VIEW POINT GOLDEN TOUCH
Jack Levy began with subtle, repeated elements "to give consistency." Even basic components such as doors were custom designed. "Some of them have glass panels to allow the light," says Levy, "but diffuse the actual view." Custom-made, Art Deco influenced molding was added for pattern and cohesion. A scrolling motif repeats on Regency style side chairs and on custom-designed carpets.
Two large sofas in an unusual back-to-back arrangement, separating them by a narrow table both useful and elegant. While one sofa embraces the view, the second ignores it. Even so, a mirror above a bar faces that sofa so the sky is reflected.

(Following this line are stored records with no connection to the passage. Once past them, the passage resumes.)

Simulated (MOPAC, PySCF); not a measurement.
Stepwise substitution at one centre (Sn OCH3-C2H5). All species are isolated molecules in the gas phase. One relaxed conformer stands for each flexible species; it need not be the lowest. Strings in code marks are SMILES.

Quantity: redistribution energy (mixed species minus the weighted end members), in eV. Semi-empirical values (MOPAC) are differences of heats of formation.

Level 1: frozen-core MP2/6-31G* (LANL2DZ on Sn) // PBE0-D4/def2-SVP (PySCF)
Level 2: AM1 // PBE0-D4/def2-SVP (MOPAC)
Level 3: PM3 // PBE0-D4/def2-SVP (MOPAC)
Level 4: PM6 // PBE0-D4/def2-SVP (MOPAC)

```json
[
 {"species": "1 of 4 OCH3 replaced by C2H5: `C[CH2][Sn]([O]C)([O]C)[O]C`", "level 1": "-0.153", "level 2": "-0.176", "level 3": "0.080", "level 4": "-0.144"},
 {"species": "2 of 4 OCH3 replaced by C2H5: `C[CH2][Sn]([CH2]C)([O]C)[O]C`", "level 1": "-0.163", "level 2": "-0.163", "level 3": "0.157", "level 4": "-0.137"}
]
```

Playing into the sophisticated sense of scale are two huge Robert Longo portraits. Contrary to what might be expected, Jack did not place them on the longest wall, which is visible from the foyer.Thus visitors first see the serenity of the subtle hues of the living room before encountering the intense portraits.
A subdued, unifying, color scheme echoes from room to room. Warm white, ecru and yellow, highlighted by rich gold, harmoniously color walls, carpets and furniture. In the library, golden brown upholstery and a gold-accented carpet set off the electrifying colors of two Andy Warhol silkscreens and a ceramic jar by Venini. Beneath a bronze sunburst mirror in the master bedroom, even the linens glow with a restrained Midas touch. The sunburst motif repeats in the dining area's twin chandeliers and. the library's Helios lamp, then is restated in unusual crystal sconces adapted as light fixtures in the master bath.
Gold also glistens in striped fabric on the dining chairs. "There is a surprising mix of mid-century with 1940s French Moderne," points out Levy. At first an open terrace, the dining area was glassed in, then, some years ago, completely integrated into the apartment. Though the slightly raised area is narrow, there is no sense of constraint because uninterrupted windows frame the dazzling view.